Re: WGLC: p2 MUSTs

On 4/08/2013 1:48 p.m., Roy T. Fielding wrote:
> On Apr 30, 2013, at 1:46 PM, Alex Rousskov wrote:
>
>>> The CONNECT method requests that the recipient establish a tunnel to
>>> the destination origin server [...], until the connection is closed.
>> The "until the connection is closed" part is misleading and inaccurate.
>>
>> There are two connections in a CONNECT tunnel: (a) between a CONNECT
>> sender and CONNECT recipient and (2) between CONNECT recipient the the
>> next HTTP hop. The tunnel termination condition is rather complex and is
>> detailed later in the same section. It may be a good idea to drop the
>> "until..." part. At least I cannot suggest a way to describe it
>> correctly as an ending of an already long sentence :-).
> Changed to "until the tunnel is closed".
>
>>> When a tunnel intermediary detects that either side has closed its
>>> connection, any outstanding data that came from that side will first
>>> be sent to the other side and then the intermediary will close both
>>> connections. If there is outstanding data left undelivered, that data
>>> will be discarded.
>> These "will"s should be rephrased as intermediary MUSTs IMO. I also
>> suggest moving them higher, before the informal risk discussion.
> Moved, fixed, and rephrased to "A tunnel is closed when ..."
>
>>> A client MUST NOT send header fields in a TRACE request containing
>>> sensitive data
>> The above rule seems too onerous to proxies. Replace "MUST NOT send"
>> with "MUST NOT generate"?
> Fixed.
>
>>> 5.1.1.1 Use of the 100 (Continue) Status
>>> Requirements for HTTP/1.1 clients:
>>> ...
>>> Requirements for HTTP/1.1 proxies:
>> Should we explicitly exclude proxies from the first group of
>> requirements by saying "Requirements for user agents" instead of
>> "Requirements for clients"?
> No, the first set applies to proxies that want to use 100-continue
> for their own reasons.
>
>>> MUST contain an updated Max-Forwards field with a value decremented by one (1).
>> A lot of proxies violate this MUST because they cannot grok and, hence,
>> cannot decrement large integer values. Interoperability problems might
>> happen when a client generates Max-Forwards with a maximum value it can
>> store (e.g., to count the number of hops to the origin server) but the
>> proxy cannot store such a large value (e.g., 64bit vs 32bit).
>>
>> Perhaps we can relax this rule by allowing proxies to decrement by "at
>> least one", so that a huge value can be replaced with the maximum value
>> the proxy can represent?
> Changed to
>
>    If the received Max-Forwards value is greater than zero,
>    the intermediary MUST generate an updated Max-Forwards field
>    in the forwarded message with a field-value that is the lesser of:
>    a) the received value decremented by one (1), or
>    b) the recipient's maximum supported value for Max-Forwards.

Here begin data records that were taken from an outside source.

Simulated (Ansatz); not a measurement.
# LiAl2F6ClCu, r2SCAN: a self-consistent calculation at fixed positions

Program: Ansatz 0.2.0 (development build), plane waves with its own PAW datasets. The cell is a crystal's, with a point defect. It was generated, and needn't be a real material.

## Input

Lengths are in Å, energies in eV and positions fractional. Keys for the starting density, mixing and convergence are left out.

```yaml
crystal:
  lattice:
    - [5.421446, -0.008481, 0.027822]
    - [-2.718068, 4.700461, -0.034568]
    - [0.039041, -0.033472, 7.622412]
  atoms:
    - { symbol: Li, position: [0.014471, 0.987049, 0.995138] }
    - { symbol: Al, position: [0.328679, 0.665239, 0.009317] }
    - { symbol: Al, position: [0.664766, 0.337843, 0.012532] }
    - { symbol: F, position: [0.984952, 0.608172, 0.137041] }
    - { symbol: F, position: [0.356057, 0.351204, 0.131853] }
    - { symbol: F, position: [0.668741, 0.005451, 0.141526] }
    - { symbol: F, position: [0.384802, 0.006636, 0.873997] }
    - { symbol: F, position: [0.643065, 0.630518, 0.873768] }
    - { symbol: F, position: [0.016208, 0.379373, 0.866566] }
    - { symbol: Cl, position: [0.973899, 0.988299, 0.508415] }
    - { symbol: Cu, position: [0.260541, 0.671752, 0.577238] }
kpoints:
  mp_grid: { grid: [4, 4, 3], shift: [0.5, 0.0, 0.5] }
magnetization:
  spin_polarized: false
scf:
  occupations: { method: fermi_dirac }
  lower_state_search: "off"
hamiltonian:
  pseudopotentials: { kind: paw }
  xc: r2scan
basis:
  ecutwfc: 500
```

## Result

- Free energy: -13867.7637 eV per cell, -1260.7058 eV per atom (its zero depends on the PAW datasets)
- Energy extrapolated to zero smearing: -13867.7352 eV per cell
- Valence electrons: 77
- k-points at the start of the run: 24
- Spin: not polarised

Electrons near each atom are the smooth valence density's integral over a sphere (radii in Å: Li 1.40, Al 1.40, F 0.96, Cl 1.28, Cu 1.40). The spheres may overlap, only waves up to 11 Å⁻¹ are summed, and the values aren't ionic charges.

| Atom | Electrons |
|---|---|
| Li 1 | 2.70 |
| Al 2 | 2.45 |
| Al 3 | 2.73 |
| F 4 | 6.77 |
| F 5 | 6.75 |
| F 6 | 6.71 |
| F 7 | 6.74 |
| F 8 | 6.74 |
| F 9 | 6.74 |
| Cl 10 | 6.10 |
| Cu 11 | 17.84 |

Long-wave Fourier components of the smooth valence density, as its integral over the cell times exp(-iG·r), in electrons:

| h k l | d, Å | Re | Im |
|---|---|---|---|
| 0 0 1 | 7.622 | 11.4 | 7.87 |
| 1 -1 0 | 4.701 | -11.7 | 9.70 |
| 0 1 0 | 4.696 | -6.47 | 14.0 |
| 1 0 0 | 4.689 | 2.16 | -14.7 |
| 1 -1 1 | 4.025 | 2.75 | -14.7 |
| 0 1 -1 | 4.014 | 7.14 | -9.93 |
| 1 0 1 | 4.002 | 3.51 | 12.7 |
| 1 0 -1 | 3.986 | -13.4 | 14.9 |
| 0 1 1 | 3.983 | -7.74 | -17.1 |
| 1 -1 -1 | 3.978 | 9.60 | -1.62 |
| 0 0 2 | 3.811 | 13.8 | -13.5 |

Isn't Max-Forwards used for sending OPTIONS and such to a specific hop?

I know these limits are theoretically supposed to be absurdly high. But 
if the implementation decided that the limit would be 2 or something the 
above rules would break tracing. For example the client would get back a 
constant response gnenerated from hop X+2 when it was querying hop X+3 
to X+N.

I think an error response would be better if Max-Forwards is bigger than 
the implementation can support.

FWIW: there are big-math tricks that can be implemented to increment or 
decrement arbitrarily large numeric values using a counter counter as 
small as 8-bit if neccesary so while the speed issue is relevant the 
X-bit overflow shodul not be. The old Co-Advisor test for this was to 
send a 72-bit numeric value in the header and expect successful decrement.